To avoid this use everything in the same character set, preferably UTF-8.
When I say everything I want to say
- The Encoding of .php, .js, .css, .html files and the ones with the most text.
- The HTML header in the META tags
- Database Encoding
Eventually it may happen that you have to work with more than one encoding because of different sources such as databases, files like EXCEL worksheets (which only work well with ISO-8859-1), etc.

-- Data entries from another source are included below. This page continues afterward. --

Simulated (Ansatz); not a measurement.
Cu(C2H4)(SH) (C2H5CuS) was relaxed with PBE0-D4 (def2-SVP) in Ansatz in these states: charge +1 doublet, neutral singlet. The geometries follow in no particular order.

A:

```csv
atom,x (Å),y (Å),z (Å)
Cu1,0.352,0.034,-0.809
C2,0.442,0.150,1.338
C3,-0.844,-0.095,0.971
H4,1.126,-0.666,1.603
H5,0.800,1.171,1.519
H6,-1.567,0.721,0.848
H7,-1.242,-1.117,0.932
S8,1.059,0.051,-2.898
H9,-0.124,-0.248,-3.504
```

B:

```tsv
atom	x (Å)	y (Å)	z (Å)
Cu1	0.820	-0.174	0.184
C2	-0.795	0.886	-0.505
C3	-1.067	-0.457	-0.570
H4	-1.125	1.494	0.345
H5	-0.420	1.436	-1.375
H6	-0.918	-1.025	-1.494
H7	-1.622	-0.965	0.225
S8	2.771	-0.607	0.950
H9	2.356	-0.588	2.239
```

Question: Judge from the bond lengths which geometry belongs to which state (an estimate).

For these cases use display functions like this
function toUTF8($string)
{
if (function_exists('mb_detect_encoding')) {
$current_encoding = mb_detect_encoding($string, 'UTF-8, ASCII, ISO-8859-1');
$string = mb_convert_encoding($string, 'UTF-8', $current_encoding);
} else {
$string = utf8_decode(utf8_encode($string)) == $string ? utf8_encode($string) : $string;
}
return $string;
}
function toLatin1($string)
{
if (function_exists('mb_detect_encoding')) {
$current_encoding = mb_detect_encoding($string, 'UTF-8, ASCII, ISO-8859-1');
$string = mb_convert_encoding($string, 'ISO-8859-1', $current_encoding);
} else {
$string = utf8_encode(utf8_decode($string)) == $string ? utf8_decode($string): $string;
}
return $string;
}
In some situations, even these functions do not work. It is the case of strings concatenated with more than one encoding (believe it, this is not so unusual) and for such cases the conversion must be done character by character.